7) For what concerns the exponents in Eq.(11) that appear always the same on all sides of the singularities we note that we have the same as in the purely linear case. In that case, the singularity at $h=0$ has two power laws that are the same on both sides. Here we find the same phenomenology with exactly the same exponents in $h=-H_0$. For what concerns the prefactors: we believe that this numerical symmetry is purely accidental. Indeed we decided to look at the statistics of forces and gaps at a value of the pressure that is such that the number of contacts in $h=0$ is approximately equal to the ones that are at $h=-H_0$. This is because we wanted to have a point in which there is enough statistics to see the behavior of gaps and forces at both corners of the interaction potential. This point is therefore rather symmetric and if one looks at Figure 4 and Figure 6 we can clearly see that. However it is clear that when moving around the phase diagram the density of gaps smaller than $-H_0$ changes and, for example, this decreases to zero when going towards jamming. Therefore we do not expect any universal symmetry for the prefactors. We included in Fig.5 the cumulative distributions of gaps at pressure $p=2$ where the accidental numerical symmetry is lost and the prefactors appear to be different.
8) We thank the reviewer for asking to add the relevant references, we included them in the revisited version of the manuscript.
9) We thank the referee for point out that what we wrote was not clear. The referee is right. One can consider non analyticities that give rise either to discontinuities in the forces or to singularities, for example forces diverging at a point. As an example one could consider models of the following type v(h)=|h|^{1/2}\theta(-h) as well as $v(h)=|\ln|h|| \theta(-h)$. We mentioned that in the conclusions.
10) we apologize for the typos and thank the referee for pointing them out.
11) We did not compute in detail the phase diagram of the model which needs a replica treatment but we expect that it is different from the purely linear case. A simple yet rather clear evidence for this is the following. The topology trivialization transition, for $alpha=4$ happens when $\mu$ changes sign and in the piecewise linear case this happens at $\sigma -\sigma_J\simeq 1.2$. The jamming transition is at $\sigma_J\simeq -0.4$ and therefore the topology trivialization transition is at $\sigma_{dAT} \simeq 0.8$. In the purely linear case the topology trivialization at $alpha=4$ is at $\sigma\simeq 0.6$. Note that the jamming point for the algorithm we are using does not change between the purely linear and the piecewise linear model.
REPORT 2
We thank the reviewer for the critical assessment of our manuscript. The requested changes as well the comments have been very useful to improve the clarity of the manuscript and we are very grateful for that.
Below we give a point by point list of answers to the requested changes.
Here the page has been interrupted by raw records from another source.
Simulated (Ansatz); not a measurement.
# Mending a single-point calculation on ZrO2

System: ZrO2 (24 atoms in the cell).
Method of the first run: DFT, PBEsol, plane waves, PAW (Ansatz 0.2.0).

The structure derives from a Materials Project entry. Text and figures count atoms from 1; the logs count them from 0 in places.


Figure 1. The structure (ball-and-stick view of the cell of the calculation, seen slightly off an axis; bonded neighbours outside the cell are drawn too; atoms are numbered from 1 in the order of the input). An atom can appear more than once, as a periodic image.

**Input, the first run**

1) We clarify what is the connection between the power laws and pseudogaps observed in the statistics of local minima and the "proliferation of non-linear excitations, avalanches and crackling noise" we discussed in the text. The main reason why the pseudogaps and power laws in the force and gap distribution are important is that these properties control the response of the system to external perturbations. This has been verified at jamming for hard spheres (see the review by Muller and Wyart, Ann. Cond. Mat. Phys. 2015) as well as in the purely linear perceptron case (see S. Franz, A. Sclocchi, P. Urbani, arxiv:arXiv:2010.02158). Imagine to perform a compression of the system. Isostatic systems stay stable up to the point the force balance condition cannot be verified anymore. This happens when forces exit their stability intervals. In our case this happens when forces exit their stability interval (0,1) and (1,2). This instability is not controlled by the Hessian in local minima (this is why we addressed these excitations as "non-linear", since they are not described by harmonic linear response). When one triggers an excitation, the system looses isostaticity and undergoes an avalanche in which there is a rearrangement of contacts. These avalanches have been shown to be large and power law distributed in the linear perceptron case. We did not investigate them in this work even if we believe that they will show up again for the piecewise linear case because of the same mechanisms described in S. Franz, A. Sclocchi, P. Urbani, arxiv:arXiv:2010.02158.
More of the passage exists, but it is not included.